Neutral Citation: 2001 FCT 578

MONTRÉAL, QUEBEC, THE 1st DAY OF JUNE, 2001

Present:           Mr. RICHARD MORNEAU, PROTHONOTARY

Between:

WEIGHT WATCHERS INTERNATIONAL, INC.

                                                                                                                                               Plaintiff

                                                                          AND

                                                      VALE PRINTING LIMITED

                                                                           and

THE CANADIAN INSTITUTE OF CULTURAL AFFAIRS

(carrying on business as ICA CANADA)

and

ONTARIOSTAR AIRCRAFT COMPANY INCORPORATED

and

MANFRED HUMPHRIES

                                                                                                                                         Defendants

ORDER

This motion by the defendants is dismissed with costs.

Richard Morneau

Prothonotary

Certified true translation

Suzanne M. Gauthier, LL.L., Trad. a.


Date: 20010601

                                           Docket: T-238-00

Neutral Citation: 2001 FCT 578

Between:

WEIGHT WATCHERS INTERNATIONAL, INC.

                                                           Plaintiff

                                AND

            VALE PRINTING LIMITED

                                 and

THE CANADIAN INSTITUTE OF CULTURAL AFFAIRS

(carrying on business as ICA CANADA)

and

ONTARIOSTAR AIRCRAFT COMPANY INCORPORATED

and

MANFRED HUMPHRIES

                                                     Defendants

REASONS FOR ORDER

Mr. RICHARD MORNEAU, PROTHONOTARY:


[1]         This is a motion by the defendants, essentially for the purposes of obtaining the removal of the plaintiff's solicitors from the case, or an examination of one of the plaintiff's solicitors (Mr. Robbins), or the striking out of paragraphs in the amended statement of claim of September 27, 2000 (the statement of claim) or in an affidavit filed by Mr. Robbins in the context of an application for an interlocutory injunction. It is apparent, however, that it is the removal of Mr. Robbins or his firm from the case that is the focus of the defendants' motion.

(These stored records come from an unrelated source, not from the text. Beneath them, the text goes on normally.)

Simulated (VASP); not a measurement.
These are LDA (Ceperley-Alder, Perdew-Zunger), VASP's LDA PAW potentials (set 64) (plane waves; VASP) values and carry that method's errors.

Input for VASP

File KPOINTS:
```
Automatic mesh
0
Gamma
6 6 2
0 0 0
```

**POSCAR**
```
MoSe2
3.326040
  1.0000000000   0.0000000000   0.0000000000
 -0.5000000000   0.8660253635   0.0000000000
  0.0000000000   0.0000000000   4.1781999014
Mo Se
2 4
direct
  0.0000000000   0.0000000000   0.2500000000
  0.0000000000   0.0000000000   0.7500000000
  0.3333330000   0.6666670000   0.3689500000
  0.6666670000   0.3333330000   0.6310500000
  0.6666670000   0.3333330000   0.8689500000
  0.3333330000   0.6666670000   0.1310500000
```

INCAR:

[2]         I think it is appropriate to begin my analysis by referring to the current state of the law on the issue of forcing the removal of counsel acting in a case.

[3]         Here is what was said to this effect in Imperial Oil Ltd. v. Lubrizol Corp. (1999), 86 C.P.R. (3d) 331, at page 336, where Nadon J. of this Court refers to the comments by the Ontario Divisional Court in Heck v. Royal Bank (1993), 52 C.P.R. (3d) 372:

I believe courts should be reluctant to make what may be premature orders preventing solicitors from continuing to act. In view of the expense of litigation and the enormous waste of time and money and the substantial delay which can result from an order removing solicitors, courts should do so only in clear cases. I adopt the approach taken on this point in Carlson v. Loraas Disposal Services Ltd. (1988), 30 C.P.C. (2d) 181 (Sask. Q.B.), at p. 188.

As discussed in the Carlson decision, an application to remove counsel can be made to the trial judge when it is certain there is a problem. In this case Mr. Green may, or may not be, subpoenaed to testify. Concessions or admissions may be made which will obviate the need to call him as a witness. The evidence he could give may be readily obtainable from other witnesses. As issues are developed, or resolved during trial, his evidence may not be required at all. A trial judge will be in a much better position to determine if his firm should be disqualified.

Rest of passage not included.